Joanna was an Alto when she first arrived. She was tall, with plump lips, and impossibly long legs, and short sandy blond hair. I was mesmerized by her for at least a year before I realized that she was just a regular person. So when I started lessons it was with Joanna. Nervous is not deep enough of a word to describe how I felt, but she made it feel easy. So I dang, and she gasped, and said, "You are a soprano, my dear". "No, I've always been an alto, I like being an alto." But she would have none of it. So a soprano I became. Little did I know she was becoming one herself, a colouratura at that!

Anyway, we had lessons for a few months, and became close friends in the process. her fiance, Sam, was the funniest guy I'd ever met, and they joined the bell choir that I was in, much to my amusement. Between our director and Johanna and Sam, the bells never sounded better.

I don't remember the timeline of everything after that because it was all so smushed together. The end results were that I was a bridesmaid in Johanna and Sam's wedding, Johanna became the children's choir director, and even accompanied us on a mission trip to New Mexico.

Then they moved. And I missed them. And she had a baby, and then another. And I needed a new voice teacher. Enter Autumn. Equally beautiful to Johanna. She had long kinky curly blond hair, and large blue eyes, a very flirty overall demeanor. Her friend, Kimberly, also began choir at our church them too. She was a statuesque Alto, with fiery red hair. I could just see her on stage in full costume.

My own life decisions during this time were tumbling in the direction of opera, and music education, and vocal performance, and everything MUSIC. It was easy to fall in love with it all when a never ending tide of incredible vocalists kept entering our sanctuary and egging me on.

Autumn pushed me. She was not so easy as Sandy. But I was still so afraid to screw up, to sound bad, that I held back. She taught be solfege. I already knew the signs and meanings, but not how to read music that way. We used hymns out of the United Methodist hymnal, and I write the letters in pencils and then stammer them out in a nervous voice.

When Autumn and Kimberly graduated, they both held performances at the church. What I heard was so astounding, so gorgeous, that I knew I wanted to do it too. I still have the programs from their musical offering, so I can find the songs they sang when I need to hear them.

Then I left for college. I was on a partial music scholarship that I'd had to audition for. That experience has almost been completely blocked from my memory. Ugh, a story for another time when I nerve endings can handle it.
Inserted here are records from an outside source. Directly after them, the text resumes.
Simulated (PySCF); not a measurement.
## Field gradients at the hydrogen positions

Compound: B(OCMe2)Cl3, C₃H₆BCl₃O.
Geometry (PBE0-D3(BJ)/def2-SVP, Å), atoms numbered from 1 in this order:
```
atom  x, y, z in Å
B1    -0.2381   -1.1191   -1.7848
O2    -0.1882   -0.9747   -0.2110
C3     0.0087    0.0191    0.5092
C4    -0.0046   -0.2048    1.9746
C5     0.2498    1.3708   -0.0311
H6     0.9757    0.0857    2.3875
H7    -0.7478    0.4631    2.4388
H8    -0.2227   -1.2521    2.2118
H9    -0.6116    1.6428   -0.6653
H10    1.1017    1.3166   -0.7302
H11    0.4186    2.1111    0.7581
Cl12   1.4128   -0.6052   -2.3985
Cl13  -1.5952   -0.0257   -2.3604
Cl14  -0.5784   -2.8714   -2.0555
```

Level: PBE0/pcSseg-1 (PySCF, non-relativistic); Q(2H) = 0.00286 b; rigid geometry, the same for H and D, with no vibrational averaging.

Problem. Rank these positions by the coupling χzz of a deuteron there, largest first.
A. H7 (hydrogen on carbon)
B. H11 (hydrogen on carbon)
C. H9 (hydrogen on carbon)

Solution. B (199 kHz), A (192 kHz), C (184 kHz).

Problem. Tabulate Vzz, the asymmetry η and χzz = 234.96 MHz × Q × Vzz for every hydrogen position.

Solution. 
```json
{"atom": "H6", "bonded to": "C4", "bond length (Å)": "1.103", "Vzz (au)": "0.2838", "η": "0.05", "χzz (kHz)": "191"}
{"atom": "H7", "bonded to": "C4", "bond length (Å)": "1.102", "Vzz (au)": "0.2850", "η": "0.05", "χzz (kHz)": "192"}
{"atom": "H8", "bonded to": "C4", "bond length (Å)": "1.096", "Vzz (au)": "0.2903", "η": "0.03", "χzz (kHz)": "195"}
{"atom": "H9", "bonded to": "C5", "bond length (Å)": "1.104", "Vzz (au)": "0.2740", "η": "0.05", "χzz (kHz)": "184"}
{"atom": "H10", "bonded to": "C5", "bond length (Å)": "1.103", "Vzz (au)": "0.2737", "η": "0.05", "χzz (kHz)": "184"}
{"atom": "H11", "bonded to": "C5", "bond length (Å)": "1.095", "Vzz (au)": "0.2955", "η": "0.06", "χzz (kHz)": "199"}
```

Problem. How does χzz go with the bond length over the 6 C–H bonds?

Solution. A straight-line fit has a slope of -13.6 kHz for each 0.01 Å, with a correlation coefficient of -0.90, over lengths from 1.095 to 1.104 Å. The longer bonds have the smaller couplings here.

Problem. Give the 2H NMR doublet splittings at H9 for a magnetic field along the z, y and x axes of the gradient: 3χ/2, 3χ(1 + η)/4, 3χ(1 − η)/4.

So I was sent to find the soprano voice teacher on the first day of registration. Like a fool, I assumed the woman in front of the sign telling she was the soprano teacher was actually her. Instead, she was the gruff alto teacher, who scared me a little. I'd never been so glad to be a soprano. My actual teacher was lovely, again with the gorgeous women who tried to shape my voice. If you can think of the most flamboyant Italian last name imaginable, that was something close to her last name. She pushed me even harder, and God I loved it, but I still couldn't just let go and sing the way God Almighty intended me to. It was a constant struggle within me, to just sing already and deal with the pressure of screwing up at the same time. It didn't help that one of my professors went to college with my Dad and expected me to be PHENOMENAL at the time.

Needless to say I never met my potential there. I changed my major the elementary education, and never wanted to sing like that again. The itch came when I'd been married for about 3 years with no choir to sing with. I auditioned for and made it into the local community chorale that met at the college where my husband taught. My shining moment was singing The Messiah when I was 5 months pregnant with Winston.

Now...now...I need to sing. It's required. I can't help it or push it away anymore. I'm starting back to school with a couple of classes this summer, and then womb-willing, full time in the Fall when both boys are in school. I am ecstatic. Holding back is no longer an option. Just sing, Mama. Just sing.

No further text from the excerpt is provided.